The Minute After: Minnesota

  • 02/26/2013 10:22 pm in


Thoughts on a 77-73 loss to the Golden Gophers:

Minnesota, fresh off a a visit from a sports psychologist and a players-only meeting over the weekend, had its mind right for No. 1 tonight in The Barn. This would not be the Golden Gophers team that found itself embarrassed after two back-to-back 20-point losses, another Tubby Smith team losing its way again in the dead of the Minnesota winter. No, this would be the team that once found itself in the Top 10 in all of college basketball — one with experience and talent and athleticism. A team that made a furious rally against the Hoosiers on Jan. 12 inside Assembly Hall and nearly pulled out a victory.

Trevor Mbwake would make sure Indiana knew early that this game was going to be a physical war in the paint. He would score 10 of Minnesota’s first 14 points and simply could not miss, would not miss. Six years in the college game, the first under Tom Crean, and it was one of his finest performances. Mbwake would keep the grind and the hustle going all night despite foul trouble, and finished with 21 points (8-of-10 from the field, 5-of-7 from the line), 12 rebounds and a block of Cody Zeller in the first half that said: “Yes, Player of the Year candidate, I came to compete tonight.”

Half of Mbwake’s rebounds were on the offensive end of the court, and this is where Minnesota would beat the Hoosiers possession after possession after possession (after possession after possession). An atrocious Golden Gopher performance beyond the arc (4-of-20) was offset by Minnesota’s beasting on the boards; it snatched an ungodly 53.4 percent of its misses, leading to 23 second-chance points. It led to the Gophers taking 11 more shots than the Hoosiers and helping it score 40 of its 77 points inside the paint. Twenty-three offensive rebounds in total, and it was simply too much for Indiana to overcome. Minnesota out-rebounded the Hoosiers and outscored them on a per-possession basis (1.23 vs. 1.13). This does not happen often.

Indiana has gotten off to strong starts on the backs of Christian Watford and Cody Zeller so often this Big Ten season, but they were but ghosts in the 85-year-old Williams Arena. Mbwake and Rodney Williams put Zeller on his heels in first half with a pair of blocks. Zeller would head to halftime with zero fields goals and two points. He wouldn’t make his first bucket until the 8:40 mark of the second half. He would end the game on the bench, fouled out of the contest. The Washington, Ind. native would make all five of his free throws and snag seven boards, but finished the game just 2-of-9 from the floor.

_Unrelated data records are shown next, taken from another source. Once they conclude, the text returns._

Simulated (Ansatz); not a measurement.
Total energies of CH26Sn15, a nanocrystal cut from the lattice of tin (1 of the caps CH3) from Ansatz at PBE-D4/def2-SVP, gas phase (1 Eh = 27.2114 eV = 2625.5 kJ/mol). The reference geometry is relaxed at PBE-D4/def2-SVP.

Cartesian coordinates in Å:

Watford, the model of scoring consistency over the last few months, only mustered one bucket until the last minute of the game, when he’d net both a trailing and corner 3-pointer for six quick points to give Indiana hope. His streak of 19 straight Big Ten games scoring double-figures ended tonight, though, as he would finish with eight points.

Jordan Hulls was feeling it, the quick release so finely documented by Dan Dakich on the ESPN telecast, dropping trey after trey in the first half. But Hulls’ 5-of-7 performance from beyond the arc for 17 points was punctuated by just a 1-of-3 mark in the second half. His only make after intermission dropped late with a 3-pointer from the Wisconsin-Minnesota border.

Tonight’s loss is not of the sky-is-falling variety. ESPN Bracket Lord Joe Lunardi swiftly tweeted when it looked as if the Hoosiers might fall that Indiana would not lose the No. 1 overall seed with a loss. Minnesota is better than it’s been playing of late and clocks in at No. 19 in the nation via Ken Pomeroy. The Hoosiers did not lose poise or wilt under the weight of the crowd; Minnesota simply outworked them. Three losses in the Big Ten season at this juncture still has the Hoosiers on the top of the heap.

But that’s not how it may end. Indiana’s loss tonight could have cost it an outright grasp of the conference title depending on how things shake out. Wins against Ohio State and Michigan State on the road had hopes high, but nothing is ever guaranteed in Big Ten basketball, and there’s still season left to play.